As queers often recollect about themselves, I always knew I was different and that my school and Christian community disliked those who were different, including the mysterious and notorious homosexuals. Yet, here in a video game, a young female named Terra was being persecuted both by society and the government for being different- in this case, she was ostracized for her magical abilities. While I myself didn’t have magical abilities (and still don’t, dammit!), I felt a sympathy for this characters as I myself was quite unpopular in my class for being the “different kid.” As the story progressed, Terra meets other societal outcasts – punks, rebels, disgraced soldiers – and in a game strife with metaphor that commented on genocide, miscegenation, totalitarian governments, and war, I would realize years later that Final Fantasy III taught me a very important lesson. It was ok, maybe even essential to be different/queer/that “notorious other,” because the world needs people like us to challenge the status quo. If Terra and her friends taught me that, then Samus Aran taught me what a feminist looks like, that is, if she lived in the future and was a bounty hunter in outer space.

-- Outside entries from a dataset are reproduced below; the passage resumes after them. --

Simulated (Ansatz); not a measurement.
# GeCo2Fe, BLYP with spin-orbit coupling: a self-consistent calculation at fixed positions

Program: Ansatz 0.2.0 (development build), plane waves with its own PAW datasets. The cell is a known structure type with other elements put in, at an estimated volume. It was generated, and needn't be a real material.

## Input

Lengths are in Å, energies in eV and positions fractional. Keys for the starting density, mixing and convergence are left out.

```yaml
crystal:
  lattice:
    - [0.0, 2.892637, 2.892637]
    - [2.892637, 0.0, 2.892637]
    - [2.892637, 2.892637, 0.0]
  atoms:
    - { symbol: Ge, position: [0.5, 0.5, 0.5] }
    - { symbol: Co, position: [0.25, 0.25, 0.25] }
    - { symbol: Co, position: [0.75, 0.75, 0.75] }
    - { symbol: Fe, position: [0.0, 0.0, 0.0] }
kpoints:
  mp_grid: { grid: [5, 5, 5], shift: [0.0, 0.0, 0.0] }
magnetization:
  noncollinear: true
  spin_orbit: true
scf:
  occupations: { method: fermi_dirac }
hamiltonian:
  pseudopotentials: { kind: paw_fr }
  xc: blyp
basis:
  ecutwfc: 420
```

Metroid was a game back in the late 80s on the NES that was quite impactful on the gaming scene. It’s challenging, non-linear gameplay was a fresh idea, and it offered multiple surprises within each game screen. It also featured a compelling mission – you play as a bounty hunter in space who is on Planet Zebes to destroy an evil alien race and save the universe. Pretty standard archetypal plot stuff, but it was the ending of the game that was the big shocker. Upon the completion of Metroid, Samus Aran’s space suit comes off and Aran is revealed to be a woman. This solidified Samus Aran as the first major female video game action star.

Samus Aran’s reveal certainly created a sort of cognitive dissonance for players. Her suit is rather masculine, complete with muscly components that suggest a man. It is safe to assume that most people assumed they were playing a man. Thus, when the game reveals to the player that they in fact have been playing a bad-ass woman, Nintendo did something for gamers. It allowed them to be a powerful assertive woman. I first encountered Samus Aran on her Super NES title Super Metroid (games went with quite the superlatives back in the day), and was surprised myself to find that the powerful character I was playing was a woman- someone I was not in real life.

I am very much interested that games allow people to play characters that they are not in their own lives. Look at the popularity of Everquest, World of Warcraft and other massively multiplayer online RPGs. These games offer something reality doesn’t provide. Metroid allowed me to play as a woman and be a woman. I was not the most masculine kiddo, and back then, that game gave my Barbies a new life. Now instead of Disney princesses, they were action heroes saving planets and galaxies alongside Terra and her crew.

Fiction of all sorts reveals to us who we are. Video games certainly did that for me, especially as I got older. The epic stories in RPGs created a sympathetic, sensitive side within me for the disenfranchised. It was part of the path to my coming out as gay. Even if the world presses against us, like it did to Samus Aran and Terra, we’ll still fight to make it a better place. And hey, we might even be the ones to save it.